Background

On January 23, 2015, the Staff of the Division of Corporation Finance of the Securities and Exchange Commission (the “SEC”) issued a no-action letter providing that it would not recommend enforcement action with respect to a five business day timeline for tender or exchange offers for non-convertible debt securities meeting specified criteria.1 This no-action letter supersedes the prior no-action letters of the SEC for abbreviated offering periods in non-convertible debt tender offers.2 As a result, debt tender offers will no longer be eligible for the previous seven to 10 calendar day tender offer relief, and must either comply with the requirements for the five business day tender offer under the January 23 no-action letter or else be conducted as a 20 business day tender offer.

Criteria

There are very specific criteria that must be satisfied for a tender or exchange offer to be eligible to be conducted as a five business day offer. A summary of certain of the criteria3 include that the offer:

  1. be made by the issuer, its direct or indirect wholly owned subsidiary or a parent company that owns 100% of the issuer;
  2. must be for “any and all” debt securities of a class or series;
  3. not be made in connection with a consent solicitation;
  4. be announced via a widely disseminated press release disclosing the basic terms of the offer and containing a hyperlink or website address allowing holders to obtain copies of the offering documents (“Immediate Widespread Dissemination”) prior to 10:00 a.m., Eastern time, on the first business day of the offer and, if the issuer is a reporting company, including “voluntary filers,” under the 1934 Act, the press release announcing the offer must be furnished in a Current Report on Form 8-K;
  5. provide for communication by Immediate Widespread Dissemination at least five business days prior to the expiration of the offer of any change in the consideration being offered in the offer and at least three business days prior to expiration of any other material change to the offer, in each case at or prior to 10:00 a.m., Eastern time, on the first day of such five or three business day period, as applicable; and, if the issuer or offeror is a reporting company under the 1934 Act, including a “voluntary filer,” describe any change in the consideration being offered in a Current Report on Form 8-K filed with the SEC prior to 12:00 noon, Eastern time, on the first day of the aforementioned five business day period;
  6. not be financed with the proceeds of any indebtedness incurred to finance all or a portion of the consideration in the offer if such indebtedness (i) has obligors, guarantors or collateral that the targeted securities do not have, (ii) has a weighted average life to maturity less than that of the subject debt securities or (iii) is otherwise senior in right of payment to the targeted securities;
  7. provide for withdrawal rights that are exercisable (i) at least until the earlier of the expiration of the offer and if the offer is extended, the 10th business day after commencement and (ii) at any time after the 60th day after commencement if the offer has not yet been consummated;
  8. must be for cash and/or “Qualified Debt Securities” (defined to be identical securities to those sought in the tender, other than maturity, interest rate, interest payment/record dates and redemption provisions, and that have interest payable only in cash and a longer weighted average life to maturity); and
  9. must be open to all record and beneficial holders of such debt securities; provided, to the extent made with Qualified Debt Securities, must be restricted to Qualified Institutional Buyers (as defined in Rule 144A of the 1933 Act) and/or non-US persons (within the meaning of Regulation S under the 1933 Act) and must include an option for non-QIBs to receive cash for their securities approximating the value of the Qualified Debt Securities being offered.

Implications

  • Five business days versus seven to 10 calendar days

The five business day requirement of the new no-action letter is not, in effect, much shorter than the seven to 10 calendar day period under the prior no-action relief. As noted in the January 23 no-action letter, five business days in many cases will require a seven calendar day period.4 While much of the focus of the January 23 no-action letter has been the shortened period, it is arguably not the most significant change of the new no-action letter.

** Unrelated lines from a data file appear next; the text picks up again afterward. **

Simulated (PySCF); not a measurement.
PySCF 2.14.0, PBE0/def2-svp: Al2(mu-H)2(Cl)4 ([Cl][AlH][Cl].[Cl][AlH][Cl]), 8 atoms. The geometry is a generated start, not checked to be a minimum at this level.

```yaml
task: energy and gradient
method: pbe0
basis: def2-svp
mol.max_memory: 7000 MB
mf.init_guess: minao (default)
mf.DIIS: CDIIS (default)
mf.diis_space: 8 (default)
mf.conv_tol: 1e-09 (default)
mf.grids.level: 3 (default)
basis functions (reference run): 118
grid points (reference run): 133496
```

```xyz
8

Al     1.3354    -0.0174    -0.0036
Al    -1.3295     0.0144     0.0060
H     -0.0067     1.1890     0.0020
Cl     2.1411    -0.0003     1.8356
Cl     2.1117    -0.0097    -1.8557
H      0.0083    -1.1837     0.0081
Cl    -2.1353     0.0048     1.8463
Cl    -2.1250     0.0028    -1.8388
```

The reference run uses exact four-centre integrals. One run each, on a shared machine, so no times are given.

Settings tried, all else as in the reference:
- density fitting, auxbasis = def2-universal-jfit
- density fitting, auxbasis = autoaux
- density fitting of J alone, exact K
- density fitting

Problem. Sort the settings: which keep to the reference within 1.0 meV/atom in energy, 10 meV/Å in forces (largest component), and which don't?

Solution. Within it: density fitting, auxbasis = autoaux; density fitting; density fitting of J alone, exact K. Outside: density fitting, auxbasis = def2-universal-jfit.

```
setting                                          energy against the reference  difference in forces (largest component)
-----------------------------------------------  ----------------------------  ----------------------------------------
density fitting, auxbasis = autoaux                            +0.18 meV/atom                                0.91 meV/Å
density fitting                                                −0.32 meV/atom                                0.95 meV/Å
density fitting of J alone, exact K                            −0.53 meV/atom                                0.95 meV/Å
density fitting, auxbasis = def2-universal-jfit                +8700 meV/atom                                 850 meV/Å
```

  • No investment grade limitation

The new no-action position applies regardless of the rating of the target debt securities. This is a departure from the no-action letters by the Staff of the SEC providing for seven to 10 calendar day tender offers only with respect to investment grade debt.5 According to the January 23 no-action letter, the decision to eliminate this distinction was based in part on the fact that in many cases, the holders of noninvestment grade securities are more likely to be sophisticated institutional investors.

  • No waterfalls or Dutch auction tenders/exchanges

To qualify, the offer must be made for any and all of the targeted securities. Because “waterfall” tender offers are by their nature contingent offers – based on the priority level of targeted series and the amount of consideration remaining in the waterfall – waterfall tenders would not qualify for the five day tender offer period. Similarly, because the Dutch auction tender or exchange always is an offer for less than all of the outstanding series, tenders and exchanges structured as a Dutch auction would not qualify.

  • Counsel’s preliminary review

The criteria to qualify for the five business day timeline are lengthy. Further, even if the tender or exchange offer at hand does qualify under the January 23 no-action letter, the requirements for the offer are extensive. Issuers and dealer managers would be well advised to involve counsel early on to determine whether this new guidance applies to a potential transaction and to advise on the applicable requirements.